What is best in life? It is, according to Conan the Barbarian after he decided to multiclass with a level of comedian: “to crush my audience with laughter, to see the frustrating banality of everyday life driven before me, and to hear the lamentation of other comics bitching about having no money.
Unless you’re on the very highest tier of the comedy ziggurat, where upon one assumes you teabag a hillock of cocaine every morning and snort pure diamonds for brunchtime, writing comedy is not a very profitable way to spend one’s time. So why? Why do I spend so much time on it if not for the cold. hard. cash?
To save the world.
That’s right. Comedy is the one and only way that I have to save this entire cold. hard. world. How else would I go about it?
Political activisim does not solve much: it’s not swift or entertaining and it doesn’t scratch my incessant itch for instant gratification. Being helpful to my local community and emotionally available to my closet friends and family members does not solve much: I don’t why; we’re all difficult people
Nope. The only way to adequately wrestle with and then to feel for a brief, fleeting moment as if I have dominated the many frightening, painful, and overwhelming pitfalls that are intrinsic to the landscape of all of this fragile human existence is for me to write comedy that is somehow inspired by the crap that causes me anxiety.

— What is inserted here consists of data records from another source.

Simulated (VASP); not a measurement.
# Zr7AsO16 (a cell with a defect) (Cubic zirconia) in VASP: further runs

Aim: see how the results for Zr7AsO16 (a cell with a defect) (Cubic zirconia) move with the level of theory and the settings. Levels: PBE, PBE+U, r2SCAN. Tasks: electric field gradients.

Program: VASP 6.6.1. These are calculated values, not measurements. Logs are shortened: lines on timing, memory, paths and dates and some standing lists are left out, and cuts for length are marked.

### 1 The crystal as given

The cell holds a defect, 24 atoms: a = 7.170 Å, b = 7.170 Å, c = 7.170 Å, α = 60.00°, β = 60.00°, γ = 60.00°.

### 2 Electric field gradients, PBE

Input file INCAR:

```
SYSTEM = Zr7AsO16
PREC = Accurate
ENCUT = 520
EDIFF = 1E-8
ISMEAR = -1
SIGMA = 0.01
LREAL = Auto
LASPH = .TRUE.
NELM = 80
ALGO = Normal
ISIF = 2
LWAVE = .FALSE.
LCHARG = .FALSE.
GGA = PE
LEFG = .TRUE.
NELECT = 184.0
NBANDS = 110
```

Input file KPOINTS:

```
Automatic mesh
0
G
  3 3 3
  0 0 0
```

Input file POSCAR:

How does this help anything? Well, the bits of humor that I write are metaphorical signposts which stand next to life’s metaphorical pockmarks of depression, proclaiming: “There’s a ditch here. What’s with that? Am I right, People?”
I like this pit conceit, so I’m gonna drill down into it – down, down into the cold. hard. ground:
Signposts / jokes can vary greatly in their cleverness and their overall effect, but in the very least, the presence of one still serves to make people think for a second – but a second, or perhaps, perhaps, two seconds – before striding blindly past into whatever real life issue the message relates. It forces the reader to think about what they think of that hole in the ground. (Before the sign was put up they might not have even thought that the hole was even signage-worthy! The Philistines!) Wherein one person sees an obstacle, another might see a destination: a cozy burrow with a cute badger in it that they’d like to explore – or maybe the badger inside is rabid. The point being that signs have their limitations but that they’re still…they’re there…and they make us feel…something…and that’s better?
Such is comedy!
Say I support universal healthcare. Say I don’t support universal healthcare. Say I write a sketch about a universal remote that could provide universal healthcare, but is infuriatingly difficult to program.
Did I make you think just then? You bet I did, because you can’t stop thinking. It’s intrinsic to being alive.
But also because of comedy!
Activities that address the issues more directly (like the aforementioned activisim or a sense of personal responsibility in your everyday life) would be more akin to trying to fill in all the holes in your life, either by getting society to change or by doing it yourself. They are, I will admit, more effective strategies for crafting a more level and attractive landscape, but they are also extremely time and energy consuming and there’s a good chance that some asshole is just gonna come by and re-create the shit-pit you just eliminated in their own quixotic quest to fill up a different ditch or to make a mountain for themselves to climb upon and rest their balls on their hillock of cocaine and diamonds. (This represents the increasing discrepancy of wealth in our society; truly, mine is a powerful metaphor.)
Compared to shoveling through bullshit until you actually change something about your world to a signficant degree, just placing a funny note next to a given problem is easy; it is surprising, somewhat helpful most of the time; and it is extremely repeatable. So, I’m a hero. Like Conan.